June 2, 2012

Rites of Passage

One of the units in the Spanish class that many of my students take is about rites of passage. Of course, learning about the quinceañera is rite of passage that kicks off this idea that many, many cultures go through rites of passage.

Although my students may not fully realize it, they are going through a series of passages themselves this week as they end their time in middle school. This past Wednesday, we had awards night to celebrate our top students. Friday was the semi-formal dance for 8th graders only, and on the last day of school, after we usher all 6th and 7th graders off campus, we'll celebrate 8th graders being promoted to high school in a short ceremony in the gym.

All of these occasions give students opportunities to dress in their best clothing, something that shows more style than their standard blue and gray polo shirts. With the boys in combed hair and pressed shirts and the girls in their impossibly high heels, I start to image what they might look like four years from now as they graduate high school--or sometimes I even imagine them after college in their successful careers and as caring parents to small children. I'm no fortune teller, but sometimes I feel as if I can see the people they will become. It's pretty exciting!

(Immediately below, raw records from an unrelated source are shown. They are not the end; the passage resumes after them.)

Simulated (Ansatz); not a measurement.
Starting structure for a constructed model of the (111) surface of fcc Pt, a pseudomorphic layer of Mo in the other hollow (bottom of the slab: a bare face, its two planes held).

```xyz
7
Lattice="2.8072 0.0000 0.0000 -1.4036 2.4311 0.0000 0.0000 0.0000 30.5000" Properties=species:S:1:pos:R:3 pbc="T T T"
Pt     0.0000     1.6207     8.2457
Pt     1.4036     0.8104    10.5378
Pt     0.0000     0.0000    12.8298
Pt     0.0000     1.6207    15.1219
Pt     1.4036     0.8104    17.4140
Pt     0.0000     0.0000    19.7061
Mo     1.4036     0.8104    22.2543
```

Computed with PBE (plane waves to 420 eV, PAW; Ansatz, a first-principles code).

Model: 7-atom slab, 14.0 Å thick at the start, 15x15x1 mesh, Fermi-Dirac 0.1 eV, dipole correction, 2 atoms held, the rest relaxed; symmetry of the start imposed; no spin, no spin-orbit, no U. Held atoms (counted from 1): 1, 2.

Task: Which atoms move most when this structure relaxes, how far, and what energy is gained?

Some of the students do not realize what a special time this week is for them. Many had no desire to attend the dance, to wear something nice and spend time with their friends. A few are balking at having to attend the promotion ceremony, which is also optional. I'm sympathetic to their feelings on this time, as I am not the type of person who enjoys a big to-do either. Perhaps these moments are partially for loved ones to celebrate the rites of passages for our young ones. If nothing else, I do hope my students are reflecting back on their time--briefly--and looking forward to the adventures that await them.

I know that middle school completion is not that big of a deal. Seriously, what does completing middle school get a young person? Not much. A ticket to high school? Uhm...wahoo? Oh, for most of my students, their success in middle school has opened opportunities to better high schools, but ultimately, finishing middle school is really not that big of a deal in the scope of life.

If we're talking about the scope of life, the long road, the journeys, the quests, why celebrate the little successes along the way? Why not embrace the celebrations?

I know some of my students balk at the idea of this week being a rite of passage for them, while others are too well aware, and maybe a little more freaked out or emotional than usual. Whatever it is to them, I hope they will accept the handshakes and hugs and just enjoy the moment.